My data looks like this:

session, age, firstName, lastName
1, 28, John, Doe
1, 21, Donna, Keren
2, 32, Jenna, Haze
2, 52, Tommy, Lee

I'd like to get all the rows which are the largest (by age) per session. So So for the above input my output would look like:

sessionid, age, firstName, lastName
1, 28, John, Doe
2, 52, Tommy, Lee

because John has the largest age in the session = 1 group and Tommy has the largest age on the session=2 group.

I need to export the result to a file (csv) and it may contain lots of records.

How can I achieve this?

Solution 1

MongoDB aggregation offers the $max operator, but in your case you want the "whole" record as it is. So the appropriate thing to do here is $sort and then use the $first operator within a $group statement:

    { "$sort": { "session": 1, "age": -1 } },
    { "$group": {
        "_id": "$session",
        "age": { "$first": "$age" },
        "firstName": { "$first" "$firstName" },
        "lastName": { "$first": "$lastName" }

So the "sorting" gets the order right, and the "grouping" picks the first occurrence within the "grouping" key where those fields exist.

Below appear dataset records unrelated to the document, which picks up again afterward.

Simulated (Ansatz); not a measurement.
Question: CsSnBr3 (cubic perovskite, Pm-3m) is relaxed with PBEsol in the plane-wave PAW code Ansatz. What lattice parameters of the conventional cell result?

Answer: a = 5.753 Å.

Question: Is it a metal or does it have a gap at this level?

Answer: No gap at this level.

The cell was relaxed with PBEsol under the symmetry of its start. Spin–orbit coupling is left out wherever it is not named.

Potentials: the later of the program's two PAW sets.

Mostly $first here because the $sort is done in reverse order. You can also use $last when in an ascending order as well.

Solution 2

You could try the below aggregation query which uses max attribute:

   $group: {
       "_id": "$session",           
       "age": { $max: "$age" }
   { $out : "max_age" }

The results should be outputted to the new collection max_age and then you could dump it into a csv.

Note: it will give only the session and max age and will not return other fields.